As NIMBY (Not In My Back Yard) activists have become more successful in using zoning codes
to block new housing, housing supply in many metro areas has lagged behind
demand, causing housing prices to rise. In response, a YIMBY (Yes In My Back Yard) movement has arisen in a few
high-cost metros; YIMBYs
seek to fight for new housing, taking on NIMBYs
and (usually) allying with residential developers. YIMBYs focus heavily on zoning reform; they seek to reduce or eliminate government regulations that restrain housing supply.

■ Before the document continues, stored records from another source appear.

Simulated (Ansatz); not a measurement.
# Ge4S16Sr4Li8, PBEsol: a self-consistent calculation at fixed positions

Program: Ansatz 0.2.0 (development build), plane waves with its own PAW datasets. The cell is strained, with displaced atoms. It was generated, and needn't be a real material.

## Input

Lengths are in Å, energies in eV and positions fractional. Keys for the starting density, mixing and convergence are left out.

But YIMBYism as well is controversial—and not just among NIMBYs. Some progressives agree that more housing is necessary, but emphasize that even reduced citywide rents will be inadequate to house the neediest. The most extreme progressives oppose new market-rate housing, and argue that the primary solution to high rents should be government spending on low-income housing. For example, a recent article in Jacobin magazine suggests that municipalities should build 10 million new units* over the next decade. A new acronym has arisen to describe progressives who emphasize such strategies—PHIMBY, or Public Housing In My Back Yard.
A PHIMBY platform, if implemented, would be an improvement upon the status quo in some ways. Housing supply added by government is still housing supply, and thus would reduce rents for everyone. And because government-subsidized housing is likely to be directly targeted to the needy, such housing will directly benefit low-income renters. By contrast, new market-rate housing eventually benefits the poor by holding down rents, but this process may take years if not decades.
But there are two major political obstacles to PHIMBYism. The first is of course NIMBYism; the same NIMBYs who object to private housing for the middle and upper classes are likely to object even more vociferously to public housing for poor people. Even in poor neighborhoods, low-income housing is controversial. For example, Boyle Heights is a working-class Los Angeles neighborhood famous for anti-gentrification agitation—but even in Boyle Heights, low-income housing has been stalled for years due to NIMBYism. While residents of affluent aresa may see low-income housing as a threat to their way of life, residents of poor areas may believe that they have been a dumping ground for poverty for far too long, and may thus resist new homeless shelters and public housing.
The second major obstacle is cost. Subsidized housing in urban areas often costs about $700,000 per unit
. So if the United States added a million such units per year,* the taxpayer bill would run to about $700 billion per year—roughly 15 times the current budget for the Department of Housing and Urban Development, or about 15 percent of all federal spending. In recent years, the federal government has been too ideologically divided to support major new domestic spending programs, thus it is hard to imagine Congress approving such a large project. State support for such an expansion seems even more unlikely, because states are usually constitutionally required to balance their budgets and cannot spend as much on new programs on the federal government. In theory, government could fund such programs through large-scale tax increases- but this seems unlikely, not just because of public taxophobia but also because the same progressives who favor public spending on subsidized housing also favor public spending on a wide variety
of other priorities.
So even though a PHIMBY program may be substantively desirable, it may be even more politically infeasible than an aggressive program of zoning deregulation.
*I note that according to Freddie Mac, 1.62 million units per year will be necessary to meet future housing demand.